A team from the ministry of shipping is going to Port Blair next month to calm workers restive at the new structure of the port.

The ministry is going to give an option to the agitating workers to continue as employees of the new Port Blair Port Trust (PBPT) or opt to be posted elsewhere in a public sector unit. “No one is going to lose their job and if they want to work in a government job, then that arrangement can also be made by posting them elsewhere,” said a senior ministry official.
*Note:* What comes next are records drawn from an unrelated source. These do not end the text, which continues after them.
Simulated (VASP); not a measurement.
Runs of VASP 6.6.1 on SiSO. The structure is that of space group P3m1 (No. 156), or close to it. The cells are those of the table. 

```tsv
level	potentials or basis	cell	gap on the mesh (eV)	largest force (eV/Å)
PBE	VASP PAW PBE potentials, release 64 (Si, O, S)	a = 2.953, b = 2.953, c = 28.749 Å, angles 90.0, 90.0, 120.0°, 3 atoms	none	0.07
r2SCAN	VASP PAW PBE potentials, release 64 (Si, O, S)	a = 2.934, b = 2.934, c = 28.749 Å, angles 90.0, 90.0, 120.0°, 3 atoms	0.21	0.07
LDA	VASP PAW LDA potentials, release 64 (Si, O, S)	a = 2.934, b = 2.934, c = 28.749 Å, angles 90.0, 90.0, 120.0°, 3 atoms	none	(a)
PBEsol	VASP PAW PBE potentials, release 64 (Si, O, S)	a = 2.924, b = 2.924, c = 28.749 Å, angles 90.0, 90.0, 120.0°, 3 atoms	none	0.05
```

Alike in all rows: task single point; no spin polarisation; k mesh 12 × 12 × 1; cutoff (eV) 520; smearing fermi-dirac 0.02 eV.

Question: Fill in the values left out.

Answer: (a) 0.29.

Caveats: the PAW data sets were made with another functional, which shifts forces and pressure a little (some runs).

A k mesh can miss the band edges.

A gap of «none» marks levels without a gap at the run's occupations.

The PBPT, now declared the country’s 13th major port, has been facing protests from workers, who are unwilling to work in a Trust structure and fear the perks of a government job will be taken away. The port trust was formed by merging the Union Territory administration-controlled Port Management Board with the Andaman Harbour Work, which is under the ministry’s administrative control.

The port is of strategic importance and closer to two major international shipping lines, Saudi Arabia-Singapore and US-Singapore. Port Blair will have territorial jurisdiction over 23 other ports, including the East Island Port, Diglipur Port (Port Cornwalis), Mayabunder Port, Elphinston Harbour Rangat Port, Havelock Port and Neil Island Port.

The other major ports are Kolkata (including the dock complex at Haldia), Paradip, Visakhapatnam, Chennai, Tuticorin, Cochin, New Mangalore, Mormugao, Navi Mumbai (Jawaharlal Nehru), Mumbai, Kandla and Ennore. At present, the combined capacity of the existing 12 major ports is about 580 million tonnes per annum, while the total capacity of minor ports is around 250 million tonnes per annum.